Flee to be Free (Zechariah 2:6-13)

With a new year comes a bevy of resolutions to change your life. According to the Bible, change occurs through repentance. Repentance is hard because it means fleeing from the sinful things you love. It means laying down the idols of power, approval and control. But with repentance comes the blessing of freedom. Freedom from slavery to sin. Freedom from God’s judgment.

In Zechariah 2, God commands the exiles to come out Babylon. Coming out of Babylon leads to blessing, for Babylon will be judged and God’s people will be restored.

Zechariah 2:6-13

[6] The Lord says, “Come away! Flee from Babylon in the land of the north, for I have scattered you to the four winds. [7] Come away, people of Zion, you who are exiled in Babylon!”

[8] After a period of glory, the Lord of Heaven’s Armies sent me against the nations who plundered you. For he said, “Anyone who harms you harms my most precious possession. [9] I will raise my fist to crush them, and their own slaves will plunder them.” Then you will know that the Lord of Heaven’s Armies has sent me.
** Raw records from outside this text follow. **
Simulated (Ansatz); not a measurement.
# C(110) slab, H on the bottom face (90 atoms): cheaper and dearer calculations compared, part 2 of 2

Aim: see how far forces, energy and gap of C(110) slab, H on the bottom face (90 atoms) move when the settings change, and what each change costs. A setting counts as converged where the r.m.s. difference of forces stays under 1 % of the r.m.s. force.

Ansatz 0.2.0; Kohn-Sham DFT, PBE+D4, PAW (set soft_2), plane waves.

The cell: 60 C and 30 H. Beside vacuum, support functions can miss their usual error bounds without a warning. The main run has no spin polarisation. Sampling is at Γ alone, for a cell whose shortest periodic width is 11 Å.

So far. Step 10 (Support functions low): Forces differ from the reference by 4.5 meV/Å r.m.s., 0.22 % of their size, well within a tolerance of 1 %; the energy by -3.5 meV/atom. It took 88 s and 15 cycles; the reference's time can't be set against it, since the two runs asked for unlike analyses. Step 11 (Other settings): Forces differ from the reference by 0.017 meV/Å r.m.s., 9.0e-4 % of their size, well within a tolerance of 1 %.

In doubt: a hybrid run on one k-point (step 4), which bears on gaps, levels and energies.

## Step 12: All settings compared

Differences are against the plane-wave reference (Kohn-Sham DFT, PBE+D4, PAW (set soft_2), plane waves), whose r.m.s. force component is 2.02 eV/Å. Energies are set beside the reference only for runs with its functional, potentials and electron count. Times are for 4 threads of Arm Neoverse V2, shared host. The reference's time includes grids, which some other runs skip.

[10] The Lord says, “Shout and rejoice, O beautiful Jerusalem, for I am coming to live among you. [11] Many nations will join themselves to the Lord on that day, and they, too, will be my people. I will live among you, and you will know that the Lord of Heaven’s Armies sent me to you. [12] The land of Judah will be the Lord’s special possession in the holy land, and he will once again choose Jerusalem to be his own city. [13] Be silent before the Lord, all humanity, for he is springing into action from his holy dwelling.”

What does the vision mean?

The whole vision is wrought with difficult parts. For example, does the passage refer only to Zechariah’s day, the future, or a combination of both?

I think that 2:6-7 refer to the future for two reasons. First, the return mentioned here is worldwide in scope: the exiles come from “the four winds” (i.e. the whole world). It is also not surprising that Babylon is used to symbolize the evil world system which opposes God’s people (Revelation 17-18). The second return from exile is greater than the first because it is world-wide in scope. Second, Israel’s exile had two components: physical and spiritual. So although the people returned physically to the land, they still did not return spiritually to the Lord (Hence the command: “Return to Me!” 1:3).

Next, in 2:8, the speaker changes and refers to Zechariah’s day. The speaker is no longer the Lord, but Zechariah. Zechariah explains his ministry. After God revealed His glory to him, God sent him out to prophesy against the nations. God will come in judgment against the pagan nations because of what they have done to Israel (1:9).

After a message of judgment against the nations, Zechariah records a word of future hope for Israel. God is coming to them! When God comes, “many nations will join themselves to the Lord on that day, and they, too, will be my people” (1:10). Alongside the incorporation of the Gentiles in God’s people, God’s glory returns to the land (1:11-12).

Finally, everyone is commanded to be silent before the Lord, because of His great work (1:13).

When will these things be?

It’s important that biblical prophecy is not abstracted from the person and work of Jesus Christ. On the other hand, both Jesus’ cross and second coming are part of His work. So not every prophecy points to His first coming, but some point to His end of the age return. In many cases, both aspects of His work—Jesus’ first and second coming—are in view due to the already/not yet nature of God’s kingdom. In other words, some prophecies have a beginning fulfillment in Jesus’ first coming, with a climactic second fulfillment at His second coming.

It is probably that case here. Jesus came to the earth and dwelt among us (John 1:14). After Jesus’ ascension, through the preaching on Pentecost, many nations joined themselves to the Lord (Acts 2:41). The restoration of God’s people begins through the death and resurrection of Jesus. He is forming a restored Israel, which first begins with Jews and Gentiles turning in faith to the Messiah, and is later culminated in Israel (as a nation) coming to Christ which in turn triggers even more Gentiles being included in God’s people (Romans 11:11-15).

So what does this mean for me?

Zechariah 2 is a call to you for repentance. It is a call to “flee from Babylon,” the evil world system which ensnares all of us to some degree. What do you love more than Jesus? Is it power? Do you need to be right all the right? Do you always need to get your way? Is it approval? Are you workaholic because need someone to validate you? Is it comfort? Do you try to achieve comfort at all cost, even getting mad when you are inconvenienced?

Release your idols and come to Jesus this year. He will give you the freedom you long for.